Australia star receives death threat warning him not to travel to Pakistan

Australia all-rounder Ashton Agar has been the subject of a death threat warning him not to travel to Pakistan for the upcoming series.

Agar has been named in Australia's Test, ODI and T20I squads for their first tour of Pakistan in 24 years, with the first Test due to start next week in Rawalpindi.

However, as first reported by the Sydney Morning Herald and the Age, Agar's partner Madeleine was sent a threatening message on social media warning the 28-year-old not to make the trip.

The report says that both Cricket Australia and the Pakistan Cricket Board were immediately informed of the threat and that there is a suggestion it came from India and not Pakistan.

In a statement, Cricket Australia said the threat was "not considered a risk" and that "extensive security plans" are in place to protect their players.

"Cricket Australia is aware of the social media post, of which the nature and content has been investigated by the PCB, CA and combined Government security agencies," the statement read.

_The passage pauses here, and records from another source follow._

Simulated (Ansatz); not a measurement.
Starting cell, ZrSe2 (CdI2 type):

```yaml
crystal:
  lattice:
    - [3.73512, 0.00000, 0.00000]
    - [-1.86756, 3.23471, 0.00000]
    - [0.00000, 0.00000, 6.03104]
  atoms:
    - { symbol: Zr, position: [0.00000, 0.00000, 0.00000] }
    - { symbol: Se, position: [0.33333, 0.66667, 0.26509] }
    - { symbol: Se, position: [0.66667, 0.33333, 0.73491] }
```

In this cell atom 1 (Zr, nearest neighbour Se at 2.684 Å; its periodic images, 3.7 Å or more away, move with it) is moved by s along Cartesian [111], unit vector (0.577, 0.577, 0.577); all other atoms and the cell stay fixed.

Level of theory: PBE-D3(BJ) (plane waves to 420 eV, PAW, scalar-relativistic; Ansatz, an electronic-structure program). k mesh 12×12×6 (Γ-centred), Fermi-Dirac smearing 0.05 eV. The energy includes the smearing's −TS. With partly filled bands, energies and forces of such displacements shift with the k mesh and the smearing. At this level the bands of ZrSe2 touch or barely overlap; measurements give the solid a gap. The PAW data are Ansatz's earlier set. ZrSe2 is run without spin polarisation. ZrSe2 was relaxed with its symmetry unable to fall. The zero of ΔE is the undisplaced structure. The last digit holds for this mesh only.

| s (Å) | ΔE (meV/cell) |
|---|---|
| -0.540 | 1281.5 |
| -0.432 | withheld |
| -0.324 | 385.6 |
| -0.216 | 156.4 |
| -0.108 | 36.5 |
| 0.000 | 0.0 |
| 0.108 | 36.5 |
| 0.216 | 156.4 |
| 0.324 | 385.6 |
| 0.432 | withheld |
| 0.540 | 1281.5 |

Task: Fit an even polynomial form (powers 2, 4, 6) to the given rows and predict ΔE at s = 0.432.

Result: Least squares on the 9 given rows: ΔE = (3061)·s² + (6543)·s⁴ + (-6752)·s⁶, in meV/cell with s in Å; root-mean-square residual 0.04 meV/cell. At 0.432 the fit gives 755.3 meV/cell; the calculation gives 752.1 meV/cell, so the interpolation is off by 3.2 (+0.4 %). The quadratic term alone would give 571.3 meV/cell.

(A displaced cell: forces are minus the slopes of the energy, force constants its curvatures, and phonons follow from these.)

"There are extensive security plans in place for this type of social media activity, which, in this case, it's not considered a risk. No further comment will be made at this time."

A section of the message reads: "This is a warning for your husband Ashton Agar if he comes to tour against Pakistan he won’t come [back] alive."

The situation is reminiscent of an incident which occurred last year with New Zealand's abandoned tour of Pakistan.

Martin Guptill's wife Laura was sent a threatening email ahead of the tour that was ultimately deemed non-credible.

The tour was scrapped at the last minute after New Zealand received a "specific and credible threat against the team".

Pakistan's Information Minister Fawad Chaudhry later claimed the threat originated in India and that the West Indies, who toured Pakistan in December, had received a similar one which was dismissed as fake.

Australia arrived in Pakistan on Sunday and Test captain Pat Cummins said he feels "incredibly safe".

Speaking after his side's arrival, he said: "I feel incredibly safe and we've been really well looked after by the Pakistan Cricket Board. There's been lots of security upon arrival. We were straight off the plane and straight to the hotel.

"We've got a pretty good set-up and we'll be confined to the hotel except for games and training. We've travelled to places like India where you don't leave the hotel too much so we are used to it. It's comforting and we're really lucky to be surrounded by so many professionals.

"One of the factors we wanted to be really thorough on before arriving here was not only security but also bio-security. Everyone has done a fantastic job, so we can just concentrate on cricket and really enjoy our first tour here for 24 years."